Arrow Video: Erik the Conqueror (1961) - Reviewed

The knockoff picture, or more specifically the Italian knockoff film, isn’t always the most easily definable subgenre of film as the quality of such can range either from creatively inspired or plagiaristic and tiresome.  For the most part people think of multi-titled incarnations like the shameless Jaws ripoff otherwise known as The Last Shark, Great White or even Jaws Returns.  Or you get unofficial sequels such as Alien 2 or Zombi 2, some rising above the expectations of a knockoff while others fall far below the bottom tier.  In rare cases, however, such as horror maestro Mario Bava’s Caltiki: The Immortal Monster and not long thereafter Erik the Conqueror, the so-called ‘knockoff’ being presented actually manages to improve upon what was done before while differentiating itself just enough to be regarded as it’s own piece.
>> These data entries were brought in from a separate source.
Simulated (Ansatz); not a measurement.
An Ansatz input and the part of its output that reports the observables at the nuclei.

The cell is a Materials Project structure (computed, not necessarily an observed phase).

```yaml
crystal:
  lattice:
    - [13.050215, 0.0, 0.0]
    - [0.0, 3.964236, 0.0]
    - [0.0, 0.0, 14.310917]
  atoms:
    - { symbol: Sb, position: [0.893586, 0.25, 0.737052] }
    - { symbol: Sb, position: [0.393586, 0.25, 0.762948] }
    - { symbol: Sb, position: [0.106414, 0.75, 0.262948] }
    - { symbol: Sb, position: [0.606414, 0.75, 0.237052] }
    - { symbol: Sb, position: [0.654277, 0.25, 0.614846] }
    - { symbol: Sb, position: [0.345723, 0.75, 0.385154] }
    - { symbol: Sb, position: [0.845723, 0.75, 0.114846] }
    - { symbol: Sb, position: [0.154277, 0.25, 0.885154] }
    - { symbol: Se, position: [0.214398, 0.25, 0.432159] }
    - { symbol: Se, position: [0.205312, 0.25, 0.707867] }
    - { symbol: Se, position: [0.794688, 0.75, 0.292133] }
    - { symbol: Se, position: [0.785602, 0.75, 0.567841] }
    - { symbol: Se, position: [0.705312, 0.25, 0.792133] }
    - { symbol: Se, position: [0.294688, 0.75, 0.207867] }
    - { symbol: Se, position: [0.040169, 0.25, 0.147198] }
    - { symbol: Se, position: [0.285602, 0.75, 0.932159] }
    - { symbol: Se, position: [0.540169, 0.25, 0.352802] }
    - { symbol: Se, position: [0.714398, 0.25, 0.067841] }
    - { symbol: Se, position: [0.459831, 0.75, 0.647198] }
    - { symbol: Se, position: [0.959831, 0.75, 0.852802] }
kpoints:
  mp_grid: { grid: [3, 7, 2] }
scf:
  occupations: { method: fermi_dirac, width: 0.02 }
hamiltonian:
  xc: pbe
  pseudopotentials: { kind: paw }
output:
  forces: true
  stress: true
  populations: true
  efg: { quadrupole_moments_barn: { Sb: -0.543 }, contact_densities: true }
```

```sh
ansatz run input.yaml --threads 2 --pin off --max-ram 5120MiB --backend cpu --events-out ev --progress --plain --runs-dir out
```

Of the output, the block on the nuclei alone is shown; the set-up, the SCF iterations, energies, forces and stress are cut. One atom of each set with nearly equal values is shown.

Made three years after Richard Fleischer’s 1958 swashbuckler sword-and-sandals epic The Vikings starring Tony Curtis and Kirk Douglas, Mario Bava’s Erik the Conqueror more or less follows the same trajectory of Flescher’s film while serving up what would soon become Bava’s own visual panache of kaleidoscopic colors and gothic drenched atmosphere.  If you’ve seen Fleischer’s film, you’ll be familiar with the story beats involving two long-lost Viking brothers in the 9th century who find themselves on opposing sides of the battlefield between the Scandanavians and the Britains, all the while falling in love with the same woman and inevitably sparking a triangular romantic rivalry.  It’s the stuff swashbuckling fodder is made of, mixing history with old fashioned spectacle.

Bava’s Erik the Conqueror doesn’t necessarily better Fleischer’s film in terms of acting and characterization, yet the cast’s shortcomings are made up for with Bava’s opulent and openly artificial visual style.  Shooting in widescreen himself with the help of Ubaldo Terzano with a brilliantly decadent production design and neon-fluorescent lighting predating the likes of Dario Argento by over a decade, Bava transforms the archaic Viking underworld into a kind of technicolor phantasmagoria you can’t take your eyes off of.  Also startling in the pantheon of sword-and-sandals epics of the time yet germane to Bava’s work is the level of graphic violence and gore.  Take for instance an early sequence involving a Viking raid where a mother and her infant child are shown being impaled by a spear in graphic close-up.  Other scenes later involve soldiers’ bodies being riddled with arrows and images of blood drenched beaches riddled with dead bodies will also raise a few eyebrows not used to seeing this level of violence from this era.

As a Bava fan, admittedly, Erik the Conqueror isn’t the place most viewers should begin indulging in the director’s oeuvre.  That honor lies somewhere between Black Sunday or Planet of the Vampires, keeping more in line with his traditional gothic horror fare.  As it stands, the film plays more like a director-for-hire piece than something borne out of the Italian horror master’s soul.  Despite being an outlier in his career, Erik the Conqueror for Bava completists is an interesting aside, giving viewers a glimpse into a scenic widescreen detour from his usual output and providing cinephiles with a bona fide example of a knockoff picture that actually winds up bettering the source which inspired it.